The Court of Appeal has upheld the ruling of the High Court which found that Topshop’s sale of t-shirts bearing Rihanna’s image without her consent amounted to passing off.

Brief recap

In 2012 Topshop sold t-shirts with the image of Rihanna in its stores and online. Topshop had obtained a licence from the holder of the copyright in the photograph but had not obtained permission from Rihanna to use the image.

Rihanna brought proceedings against Topshop before the High Court on the basis that a substantial number of people buying the t-shirt would assume that she had endorsed it when this was not the case, and as such, the action by Topshop amounted to passing off.  

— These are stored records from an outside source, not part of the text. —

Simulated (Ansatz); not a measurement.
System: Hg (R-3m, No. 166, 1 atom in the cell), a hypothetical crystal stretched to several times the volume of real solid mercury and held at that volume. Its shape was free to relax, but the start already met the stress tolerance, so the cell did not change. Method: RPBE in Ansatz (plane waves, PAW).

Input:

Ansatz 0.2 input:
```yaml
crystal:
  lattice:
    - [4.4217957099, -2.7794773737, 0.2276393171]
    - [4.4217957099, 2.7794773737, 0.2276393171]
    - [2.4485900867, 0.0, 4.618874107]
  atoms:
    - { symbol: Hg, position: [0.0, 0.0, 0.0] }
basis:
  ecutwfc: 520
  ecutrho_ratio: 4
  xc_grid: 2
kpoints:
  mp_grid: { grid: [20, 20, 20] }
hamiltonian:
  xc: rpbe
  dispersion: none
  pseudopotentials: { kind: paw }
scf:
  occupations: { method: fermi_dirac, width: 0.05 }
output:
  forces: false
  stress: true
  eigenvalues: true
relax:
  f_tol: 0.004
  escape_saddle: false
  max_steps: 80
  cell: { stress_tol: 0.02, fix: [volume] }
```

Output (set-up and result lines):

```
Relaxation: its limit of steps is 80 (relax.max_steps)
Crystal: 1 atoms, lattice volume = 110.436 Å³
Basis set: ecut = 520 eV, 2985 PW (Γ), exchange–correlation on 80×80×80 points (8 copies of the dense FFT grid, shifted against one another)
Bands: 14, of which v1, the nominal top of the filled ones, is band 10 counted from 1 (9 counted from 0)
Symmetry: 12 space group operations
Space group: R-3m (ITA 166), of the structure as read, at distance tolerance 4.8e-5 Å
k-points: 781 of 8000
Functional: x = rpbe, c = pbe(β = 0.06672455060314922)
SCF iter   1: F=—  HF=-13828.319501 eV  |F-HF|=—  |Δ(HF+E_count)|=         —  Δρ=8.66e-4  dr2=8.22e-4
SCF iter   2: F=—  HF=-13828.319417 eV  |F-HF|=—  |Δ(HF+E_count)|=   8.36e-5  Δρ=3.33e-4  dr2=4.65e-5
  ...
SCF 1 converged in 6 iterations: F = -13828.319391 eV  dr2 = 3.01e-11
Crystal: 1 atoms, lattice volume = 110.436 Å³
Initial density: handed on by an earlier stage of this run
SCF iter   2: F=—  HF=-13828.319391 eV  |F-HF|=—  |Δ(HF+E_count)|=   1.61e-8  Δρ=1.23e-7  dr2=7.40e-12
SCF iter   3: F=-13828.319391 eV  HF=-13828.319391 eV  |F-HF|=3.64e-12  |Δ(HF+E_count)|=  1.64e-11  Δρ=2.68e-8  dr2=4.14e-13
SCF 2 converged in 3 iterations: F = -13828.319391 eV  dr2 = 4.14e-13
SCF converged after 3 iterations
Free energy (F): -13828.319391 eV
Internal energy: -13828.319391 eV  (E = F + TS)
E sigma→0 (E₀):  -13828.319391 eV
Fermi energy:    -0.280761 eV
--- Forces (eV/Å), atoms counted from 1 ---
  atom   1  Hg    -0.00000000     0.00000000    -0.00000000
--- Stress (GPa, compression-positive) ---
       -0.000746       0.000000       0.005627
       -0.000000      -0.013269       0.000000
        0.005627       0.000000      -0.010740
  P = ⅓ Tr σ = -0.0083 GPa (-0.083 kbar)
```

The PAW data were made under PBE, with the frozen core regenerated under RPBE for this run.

The High Court found that in this particular case goodwill did exist, there was misrepresentation and damages given Rihanna’s extensive endorsement activities. In addition, Rihanna had been previously associated with Topshop and the t-shirt image used was similar to the image used in the publicity for her sixth album and on promotional merchandising. In combination this all meant that Rihanna’s fans might believe that the t-shirt bearing an image which “is not just recognisably Rihanna, [but] it looks like a publicity shot for what was a recent musical release”, was endorsed by Rihanna when this was simply not the case. 

The Court of Appeal stated that there is no ‘image’ or ‘character’ right per se in the UK. As such, the claimant in a case such as this must show on the evidence that he has a relevant goodwill, the activities of the defendant amount to a misrepresentation that he had endorsed or approved the goods or services of which he complains, and that these activities have caused or a likely to cause him damage to his goodwill and business. Rihanna was able to do this in this case and the Court of Appeal maintained the decision of the High Court.

This case highlights the extent to which modern day celebrities protect and exploit their brands through extensive endorsements, use on merchandising and high profile collaborations with well-known retailers.

The decision is a timely reminder that if use of a celebrity’s image is likely to mislead the public into believing the product is officially endorsed and this is not the case, this could amount to passing off. 

The question now remains, will Topshop accept the latest blow or appeal the decision, if given permission by the Supreme Court – a tall order!